It’s been a few years since I read the first two parts of 50 Shades of Grey – not having the stomach for the third – and a few years since I had to interact with Anastasia Steele and the eponymous Christian Grey. Returning to these people so many years later in Grey, written, as the dedication suggests because of “those readers who asked… and asked… and asked… and asked for this”, I’d like to speak to “those readers” too. I’d like to give them a piece of my mind.

Not a nice guy

However, the more I read, the more I feel almost embarrassed for Christian. He begins as not a very nice person at all, contemplating Anastasia as she stumbles into his office almost like a equestrian looking over a prize filly whose antecedents haven’t yet been verified.

“It occurs to me that I could refine her skills with the aid of a riding crop,” he muses as she fumbles, “Adeptly used, it can bring even the most skittish to heel.” And then, as she interviews him about his business (Grey is a CEO of some magical vague company that he magically vaguely built up himself) “Yes, her mouth needs training, and I imagine her on her knees before me.” Just a woman trying to be a professional with a man sexualizing her before she even gets a chance to ask a (vague) question about world hunger.

When the questioning cuts to close to the bone, when Anastasia asks him whether he’s gay, Christian reacts with a violence that doesn’t seem quite fitting with the image we’re meant to have of him as this suave, worldly, diplomatic man, “How dare she! I have an urge to drag her out of her seat, bend her over my knee, spank her and then fuck her over my desk.”

The more I read, the more I was filled with that weird, squirmy feeling you sometimes get when you see someone you once thought was so hot and so sexy, but now that you’re no longer taken by him, you’re even more mortified by his very human cravenness.

The same sad story

In fact, if he wasn’t handsome – a handsomeness he returns to over and over in the book, very bored with all the female attention he gets (“it’s just a face, sweetheart”) he could be any overpossessive mummy’s boy. I’ve known a few. I bet you have too.

Grey revisited is a sadder story than the Fifty Shades trilogy, not least because it’s the classic tale of every naïve girl seduced by an older man and told that she was sweet. The reader is meant to be swept along with Christian’s growing infatuation with her: you’re told a hundred times how “dainty” she is, how “blue” her eyes, how virginal, how pink her skin. How white.

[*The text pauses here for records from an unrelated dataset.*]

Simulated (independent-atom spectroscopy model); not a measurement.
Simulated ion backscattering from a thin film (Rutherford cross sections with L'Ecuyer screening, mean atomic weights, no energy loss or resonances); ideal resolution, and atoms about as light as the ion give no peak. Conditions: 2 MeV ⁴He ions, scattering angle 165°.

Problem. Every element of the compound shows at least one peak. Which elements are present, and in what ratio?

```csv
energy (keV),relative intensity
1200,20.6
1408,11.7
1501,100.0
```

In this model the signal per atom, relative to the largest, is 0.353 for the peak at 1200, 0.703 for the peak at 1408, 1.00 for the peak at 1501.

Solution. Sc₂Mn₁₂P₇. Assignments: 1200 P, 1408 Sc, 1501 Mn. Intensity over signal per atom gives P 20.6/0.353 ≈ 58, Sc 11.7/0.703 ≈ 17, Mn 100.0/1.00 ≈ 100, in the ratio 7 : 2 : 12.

In this case, Ana reminds me of Snow White, a pure-as-driven-snow ingénue, a creature so protected by her own purity that she moves through life in a sort of bubble wrap making people want to take care of her and feed her and tell her not to drive in the rain.

And creepy, too

Other books that I think of are the serial killer trope. “I want to flog and fuck this girl in my playroom,” says Christian, “Have her bound and wanting… needing me, wanting me.” “I groan inwardly, trying to chase away the image of her suspended from the ceiling in my playroom.” If you were reading this book as a thriller or a crime novel, it would work just as well.

I think the best comparison would be John Fowles’ The Collector, where a young man (not handsome, but rich) buys an abandoned house and “collects” a young woman he’s been eyeing, just to keep her there for his pleasure.  Much like Christian, Frederick, the man in The Collector, tells his victim he will only have sex with her if she wants it – see, see how nice I am for pretending to give you a choice – and showers her with amenities, on the condition that she never leaves his cellar. Anastasia is a virgin when she meets Christian and is very quickly deflowered and groomed to be the submissive of his BDSM dreams, a cycle he’s carrying on from his own youth when he was preyed on by a woman twice his age.

Christian wants to control Anastasia and not just in the bedroom, and perhaps that is what I have the biggest issue with: this book telling women that it’s okay to be with someone so domineering, so demanding, because they love you “somewhere inside” and it’s rather sexy to have someone demand you stay in shape and wear high heels and never wear jeans.

“If you were mine,” he hisses at Anastasia, “You wouldn’t be able to sit down for a week after the stunt you pulled yesterday.”  Or, when she “defies” him and asks a question, “Like Eve, you’re so quick to eat from the tree of knowledge.” Christian Grey is the khap panchayat you’ve always dreaded, starring as a hero in a romance novel. Good grief.

Ana-rexia

A few words about Anastasia’s seeming eating disorder though. She’s the Snow White, the Sleeping Beauty, of this tale, and it’s all magically compounded by the fact that she never seems to eat at all. Christian is obsessed with feeding her –part of his control thing – but is also obsessed about telling us, the readers, about her “slight” frame, and “delicate” features. So he loves that she’s thin, but wants her to eat bacon, eggs and pancakes every day.

In her turn, Anastasia is Ana-rexic, revolting at the idea of food, having the most trouble in their sexual contract with the idea that she’ll have to eat, and only very occasionally “grabbing” something when he forces her to. You have here a classic case of anger issues meets hunger issues.

If you read deeper into the text, you’d notice that she has definite leanings towards some kind of dependence or the other, drinking frantically when she can, both asking him to hit her and begging him not to, and obediently following his lead for the most part, except for the one or two times she doesn’t. She enables his extreme possessiveness – the number of times “you’re mine, only mine” comes up in the text is alarming – and finally, when she does get the courage to break up with him, she’s back in his arms within the week.

Grey? I think a better title for this would be Run, Ana, Run. Run to a place with fluffy towels and a first time that will light candles and lead you through it and a man who doesn’t insist on being in every part of your life from the moment you meet him, and someone who will make you feel like it’s okay to let go and eat a cupcake every now and then.